Wednesday, October 28, 2009

A Captured Moment

I am definitely a sentimentalist. Sometimes to a fault. I have a hard time getting rid of things, because I'm afraid I'll be letting go of memories. I'm so wistful sometimes, it is sickening. So I have to share this captured moment. A picture snapped during such a simple task between father and son. I look at this, and I want to weep. Weep for those days, several years ago when my oldest, Brendan was a toddler. Some days I wish I could just rewind....

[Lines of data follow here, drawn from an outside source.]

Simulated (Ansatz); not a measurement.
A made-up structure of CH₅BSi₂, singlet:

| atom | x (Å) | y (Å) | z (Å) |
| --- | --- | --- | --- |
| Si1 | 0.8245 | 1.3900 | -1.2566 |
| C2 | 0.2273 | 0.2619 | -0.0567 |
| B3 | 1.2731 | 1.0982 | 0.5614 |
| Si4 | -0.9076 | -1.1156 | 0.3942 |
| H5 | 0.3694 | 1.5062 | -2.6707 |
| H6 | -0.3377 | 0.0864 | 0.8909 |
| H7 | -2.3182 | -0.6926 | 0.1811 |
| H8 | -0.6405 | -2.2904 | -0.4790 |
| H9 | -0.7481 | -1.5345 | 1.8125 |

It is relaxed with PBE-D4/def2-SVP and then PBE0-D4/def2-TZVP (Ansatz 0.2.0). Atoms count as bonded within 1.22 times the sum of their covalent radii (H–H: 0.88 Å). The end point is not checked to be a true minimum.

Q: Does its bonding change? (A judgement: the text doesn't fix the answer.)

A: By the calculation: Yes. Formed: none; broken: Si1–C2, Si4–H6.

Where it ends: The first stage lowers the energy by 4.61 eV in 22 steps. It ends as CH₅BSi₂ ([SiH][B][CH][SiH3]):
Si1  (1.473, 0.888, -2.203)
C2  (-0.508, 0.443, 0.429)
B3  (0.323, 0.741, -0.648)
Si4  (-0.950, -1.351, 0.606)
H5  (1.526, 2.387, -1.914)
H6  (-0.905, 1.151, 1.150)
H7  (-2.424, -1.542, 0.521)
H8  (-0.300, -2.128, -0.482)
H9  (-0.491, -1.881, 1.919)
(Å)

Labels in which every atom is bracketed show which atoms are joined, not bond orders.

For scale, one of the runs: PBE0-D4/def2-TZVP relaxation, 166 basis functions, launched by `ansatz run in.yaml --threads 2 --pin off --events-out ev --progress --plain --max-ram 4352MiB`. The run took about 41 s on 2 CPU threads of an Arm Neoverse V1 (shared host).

Thursday, October 15, 2009

Sweet Joy



Ordinary Day

Old truck holding something special

Can't hold back

Must express himself

Explosion of pure joy





Sweet Relief


Monday, October 5, 2009

Quality Time

Since my husband has been working long hours, he has been trying to spend one-on-one quality time with each of the kids. Each child has different interests and values their time with their daddy in a different way. For Nolan, he took him to wash and put gas in his truck. And Nolan loved this! He even "wrote" about it in his journal at school. Alaina is content with riding in daddy's truck to go get ice cream. One Sunday afternoon, Brendan wanted to build something with his dad, so the two of them went up to the lumber store and whipped this up from scratch. Of course, it's nothing to my husband who is a carpenter. But I was impressed, because I could never do this.


Notice the sad eyes because this was taken right before my husband went back to work. Brendan has a hard time every week when he leaves to go back to work. But, it won't be like this forever. There is a light at the end of the tunnel.

On another note, can I just say that parenthood is so hard sometimes! I am really struggling right now with making the best decisions for my kids. It is so hard to know what to do for them. I just pray daily that I make the right choices for them so that they can learn to their full potential and grow up to be the men that God intends for them to be. I know He has a plan for them....I know that full well.